Top parking execs refuse to release salaries
Figures for president and VP censored on management list that city agency made public
The salaries of the two top players at the Toronto Parking Authority remain a secret despite all other senior executives voluntarily releasing their pay.
The parking authority released a list of salaries of senior management to the Star on Friday. The salaries of president Lorne Persiko and Marie Casista, vicepresident of real estate and marketing — both of whom are on paid leave pending an investigation into a questionable land deal — were censored.
“Where there are individuals for which the information is not provided, the individual did not give consent to disclose,” said a letter from the parking authority accompanying the list of salaries. The only information provided about Persiko’s remuneration is that he is afforded a leased vehicle.
Persiko and Casista were put on paid leave after a damning auditor general’s report in June concluded the parking authority was planning to overpay for a parcel of land in North York by more than $2.5 million.
The authority, which manages all Green P parking in Toronto, is under new direction from interim president Andy Koropeski. The board is now chaired by city manager Peter Wallace, who, in an extraordinary measure, was put in place by city council following the auditor’s report.
The Star has tried for more than a year to find out how much Persiko and other parking authority executives are paid, but the city agency hired an employment law firm and spent more than $5,000 to thwart those requests.
Typically, the salaries of heads of city agencies and corporations can be found on the province’s public sector salary (Sunshine) list. The parking authority is exempt, the city has said, because even though it collects hundreds of millions on behalf of the city, it receives no public funding.
In July, Mayor John Tory told the Star he believed the salaries should be public and asked staff to find a way to make that possible.
“All the money in the Toronto Parking Authority (TPA) is public money,” Tory told the Star then.
Persiko did not return a request for comment Friday. Casista’s husband, Real Casista, told the Star on Friday that her salary was “personal information.”
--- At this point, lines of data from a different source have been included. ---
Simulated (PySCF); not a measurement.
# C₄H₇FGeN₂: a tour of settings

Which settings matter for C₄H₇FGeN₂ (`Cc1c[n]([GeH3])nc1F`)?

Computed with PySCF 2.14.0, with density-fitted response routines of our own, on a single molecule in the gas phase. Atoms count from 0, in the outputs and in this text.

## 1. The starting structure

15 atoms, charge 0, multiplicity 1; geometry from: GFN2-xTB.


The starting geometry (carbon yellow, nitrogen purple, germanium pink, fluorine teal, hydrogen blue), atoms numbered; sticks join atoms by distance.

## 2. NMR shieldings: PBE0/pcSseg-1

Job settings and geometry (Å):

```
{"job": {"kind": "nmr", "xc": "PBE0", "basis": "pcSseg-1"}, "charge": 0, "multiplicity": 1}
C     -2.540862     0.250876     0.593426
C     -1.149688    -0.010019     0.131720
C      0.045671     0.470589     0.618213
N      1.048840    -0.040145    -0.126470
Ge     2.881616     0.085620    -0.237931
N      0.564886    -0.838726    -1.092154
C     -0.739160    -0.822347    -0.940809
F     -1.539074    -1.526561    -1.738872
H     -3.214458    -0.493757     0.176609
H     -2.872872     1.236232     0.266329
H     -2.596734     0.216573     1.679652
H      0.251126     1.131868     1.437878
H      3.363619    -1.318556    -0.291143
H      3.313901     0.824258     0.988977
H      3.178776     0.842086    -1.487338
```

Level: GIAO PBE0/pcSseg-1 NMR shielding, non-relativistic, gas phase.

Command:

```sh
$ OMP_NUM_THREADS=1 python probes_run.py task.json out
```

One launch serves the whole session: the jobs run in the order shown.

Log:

The following annual base salaries and taxable benefits for 2016 were released by the authority Friday:
Andy Koropeski, vice-president of operations: $203,310; $2,230
Robin Oliphant, vice-president of finance: $203,310; $2,595
Remy Iomanaco, vice-president of design and construction: $203,310; $2,230
Ian Maher, vice-president of stra- tegic planning and IT: $203,310; $2,230
Michael Konikoff, head of marketing: $185,000
Arlene Yam Fritz, head of human resources: $185,000
More than a year ago, the Star filed an access-to-information request for the salaries of Persiko and the other top executives. The request was rejected by the parking authority on the grounds that salaries were “employment-related matters.”
The Star appealed that request to the province’s information commissioner and a decision is expected in the fall. (A subsequent access-toinformation request revealed the authority spent $5,346 in legal fees fighting the appeal.)
In the meantime, the authority released the above salaries voluntarily.
Auditor General Beverly Romeo-Beehler released her report in June about the now-cancelled land deal. It followed a10-month investigation by her office after concerns were raised by authority board member John Filion about a land deal at Finch Ave. W., and Arrow Rd., near Hwy. 400.
Romeo-Beehler’s report found the parking authority would have overpaid for the nearly two-hectare parcel by $2.63 million.
The deal, she told council, resulted from a “hairball” of relationships and potential conflicts involving Councillor Giorgio Mammoliti, the Emery Village BIA, a lobbyist working for the BIA, the TPA executives and a sign consultant working for the TPA.